Final score: Pittsburgh 8, Philadelphia 5.

On to the next one. They did it again.

What’s the Secret?

“I think experience of the past years really helped in that game,” Derick Brassard told me after Wednesday practice at UMPC Lemieux Sports Complex. “Even down two, we didn’t panic. We kinda stuck with it. There’s never any doubts in this dressing room. In between periods, we knew we (could) come back. We know we have a good team that can score some goals, so it’s just fun to be part of.”

Brassard seems like as good of a reference as any to the Penguins’ transformation in recent years. Brassard was a member of the Rangers teams that knocked out Pittsburgh in the 2014 and ’15 playoffs and battled most of his new teammates as a Senator in last year’s seven-game Eastern Conference final.

“It’s good to be on the good side,” Brassard said with a slight smile. “It just takes a lot of character to come back like that and score a lot of goals.”

For what it’s worth, the players I spoke to on the subject seemed to indicate that a team wants to be relaxed, but not too relaxed, in order to perform in amplified settings like Wells Fargo Center last Sunday, Bridgestone Arena last June, or even in the supposedly friendly environs of PPG Paints Arena.

Emotion — both positive and negative — can be good for motivational purposes, but it can easily overcome one’s better judgement. To the Penguins’ credit, that didn’t happen in Game 6.

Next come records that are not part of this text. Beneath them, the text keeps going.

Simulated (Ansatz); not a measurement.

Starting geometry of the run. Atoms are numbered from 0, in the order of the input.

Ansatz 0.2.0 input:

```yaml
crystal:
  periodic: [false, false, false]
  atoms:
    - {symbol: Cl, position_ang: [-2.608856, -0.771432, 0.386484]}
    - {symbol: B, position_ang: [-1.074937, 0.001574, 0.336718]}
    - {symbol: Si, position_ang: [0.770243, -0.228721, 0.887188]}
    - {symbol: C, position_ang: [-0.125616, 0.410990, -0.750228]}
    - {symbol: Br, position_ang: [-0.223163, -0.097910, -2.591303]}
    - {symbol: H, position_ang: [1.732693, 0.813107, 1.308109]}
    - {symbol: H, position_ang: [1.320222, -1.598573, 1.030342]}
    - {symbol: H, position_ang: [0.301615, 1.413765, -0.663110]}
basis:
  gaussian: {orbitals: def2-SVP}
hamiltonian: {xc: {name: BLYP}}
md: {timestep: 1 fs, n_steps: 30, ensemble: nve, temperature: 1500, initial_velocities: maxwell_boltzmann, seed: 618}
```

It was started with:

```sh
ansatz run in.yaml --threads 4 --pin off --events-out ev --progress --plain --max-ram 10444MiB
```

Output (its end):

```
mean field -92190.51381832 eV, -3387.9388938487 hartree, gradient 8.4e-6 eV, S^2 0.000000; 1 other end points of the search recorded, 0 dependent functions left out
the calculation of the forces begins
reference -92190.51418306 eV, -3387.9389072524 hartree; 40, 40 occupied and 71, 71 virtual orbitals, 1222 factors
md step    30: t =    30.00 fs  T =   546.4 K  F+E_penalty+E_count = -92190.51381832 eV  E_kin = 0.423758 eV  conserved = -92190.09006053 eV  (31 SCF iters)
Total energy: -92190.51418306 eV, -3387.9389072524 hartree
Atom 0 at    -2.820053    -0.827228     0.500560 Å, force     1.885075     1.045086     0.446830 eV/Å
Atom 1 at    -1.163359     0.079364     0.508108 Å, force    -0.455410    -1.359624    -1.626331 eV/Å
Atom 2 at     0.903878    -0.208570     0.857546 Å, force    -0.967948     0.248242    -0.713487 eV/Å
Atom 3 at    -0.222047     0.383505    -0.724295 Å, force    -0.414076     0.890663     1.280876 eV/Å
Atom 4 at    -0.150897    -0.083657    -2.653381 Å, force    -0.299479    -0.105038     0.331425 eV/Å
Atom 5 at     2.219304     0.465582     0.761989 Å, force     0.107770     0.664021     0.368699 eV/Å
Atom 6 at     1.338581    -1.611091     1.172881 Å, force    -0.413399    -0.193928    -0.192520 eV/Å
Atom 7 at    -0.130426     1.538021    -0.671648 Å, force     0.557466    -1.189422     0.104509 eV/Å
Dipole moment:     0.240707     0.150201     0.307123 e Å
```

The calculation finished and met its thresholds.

“It was pretty intense,” said Riley Sheahan, who was assigned a 20-minute workload in the clincher. “Guys were all engaged. I think we did a good job keeping our composure, even when we were down a couple of goals. Then we got up and I think the goal they scored at the end scared us a bit, too. We just did a good job staying composed. That starts with the leadership here, and the coaching staff did a great job, too.”

‘Composed’ is a good word for the optimal mental state in pressurized positions. ‘Balanced’ is another one.

“It’s a mental thing more than anything,” Matt Murray said. “Just competing and being relaxed at the same time. Not being overly intense or putting a lot of pressure on yourself, that type of thing. It’s all mental, so you can improve upon it for sure.”

Learn As You Go

Not that Murray wilted at all in his first playoff experience two years ago — in fact, he did the opposite — but he said he feels better equipped to handle the high-stakes games now than he did during his best impersonation of Ken Dryden.

Justin Schultz simply shrugged when I asked last week why this group of players has built up a protective shell against all the outside noise that’s inherent to this time of year. But while he might not know the origin of this new Penguins zen, he says it’s easier to find now than it was two years ago, when he was a playoff rookie and was sheltered by the coaching staff.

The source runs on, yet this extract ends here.